The Historical Tendency of Capitalist Accumulation 929

This expropriation is accomplished through the action of the immanent laws of capitalist production itself, through the centralization of capitals. One capitalist always strikes down many others. Hand in hand with this centralization, or this expropriation of many capitalists by a few, other developments take place on an ever-increasing scale, such as the growth of the co-operative form of the labour process, the conscious technical application of science, the planned exploitation of the soil, the transformation of the means of labour into forms in which they can only be used in common, the economizing of all means of production by their use as the means of production of combined, socialized labour, the entanglement of all peoples in the net of the world market, and, with this, the growth of the international character of the capitalist regime. Along with the constant decrease in the number of capitalist magnates, who usurp and monopolize the advantages of this process of transformation, the mass of misery, oppression, slavery, degradation and exploitation grows; but with this there also grows the revolt of the working class, a class constantly increasing in numbers, and trained, united and organized by the very mechanism of the capitalist process of production. The monopoly of capital becomes a fetter upon the mode of production which has flourished alongside and under it. The centralization of the means of production and the socialization of labour reach a point at which they become incompatible with their capitalist integument. This integument is burst asunder. The knell of capitalist private property sounds. The expropriators are expropriated.

 

For capitalism to exist as a mode of production, workers must be legally free to work for the highest wages. This legal requirement entails the existence of legally separate capitalist employers competing for the workers’ services. It entails also the legal freedom of workers from one another and from the means of production so that their only means to produce for their own livelihood is by offering their living labour to the competing capitalists individually, worker competing against worker. But the competition between capitalists for the use of the workers’ living labour cannot be such that the entire product of that labour is returned to the workers as wages. There must be a difference between the dead labour produced by workers and the dead labour paid to workers in exchange for the provision of their living labour such that the capitalists are able to command more living labour for the next round of production from the surplus dead labour. (How this “difference” between dead labour paid in wages and surplus dead labour is made effectual in monetary terms, and thence in political terms, is a matter with which we shall deal later.)

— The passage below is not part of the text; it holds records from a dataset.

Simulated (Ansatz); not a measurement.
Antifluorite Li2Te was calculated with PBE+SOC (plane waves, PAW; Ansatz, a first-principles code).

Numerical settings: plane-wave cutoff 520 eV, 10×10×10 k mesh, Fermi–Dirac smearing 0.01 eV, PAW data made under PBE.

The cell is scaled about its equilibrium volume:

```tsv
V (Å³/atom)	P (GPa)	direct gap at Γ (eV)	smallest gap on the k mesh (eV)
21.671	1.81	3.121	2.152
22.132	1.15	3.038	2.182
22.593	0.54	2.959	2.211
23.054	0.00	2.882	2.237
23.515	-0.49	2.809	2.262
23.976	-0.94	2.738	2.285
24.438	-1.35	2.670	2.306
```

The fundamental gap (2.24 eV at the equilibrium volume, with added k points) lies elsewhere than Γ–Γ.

It is entirely obvious that such an “exchange” – living labour for dead, objectified labour – is entirely fictitious and can be only the outcome of either fraud or violence or both! Furthermore, the capitalists must be able to decide what is produced and how and when so as to be able to enforce this false and violent “exchange” between dead and living labour politically. Thus, it appears that the productive power of social labour is to be credited entirely to the ability of the capitalist to bring together the fictitious “individual” living labours of workers with the means of production owned by the capitalist in such a way that social labour appears as the sum of individual labours, of labour powers to be rewarded with individual wages.

The essence and purpose of the wage – the “exchange” of dead for living labour – is to secure institutionally the reduction of living labour to labour power, to abstract labour. Only by securing the political, institutional, conventional objectification of living labour to labour power are capitalists able to compare their command over living labour in a manner that is trans-latable or homologated or homogenized across very heterogeneous and incommensurable concrete living labour activities. It is obvious that this homologation cannot occur at a local, circumscribed level but must rather extend throughout all branches of industrial capitalist activity by means of the centralized control and regulation of wages. This constitutes the antagonism of the wage relation and thence the class antagonism between workers and capitalists. The aim of the capitalist is to maximize the difference between the dead labour offered to the worker and the dead labour produced by the worker – between necessary and surplus labour – such that the portion of the working day going to necessary labour is reduced to a minimum and the portion going to surplus labour is maximized. This difference is called surplus value or profit. Surplus value can be maximized relatively through the compression of the working day going to necessary labour by means of new machinery (relative exploitation) or absolutely through the expansion of the mass of workers (absolute exploitation).

The contradiction at the heart of capitalism lies precisely in this: - that at one and the same time capital must seek to minimize necessary labour so as to maximize surplus labour, and yet capital cannot eliminate necessary labour because its very existence and essence is the perpetuation and expansion of necessary labour and of the wage relation!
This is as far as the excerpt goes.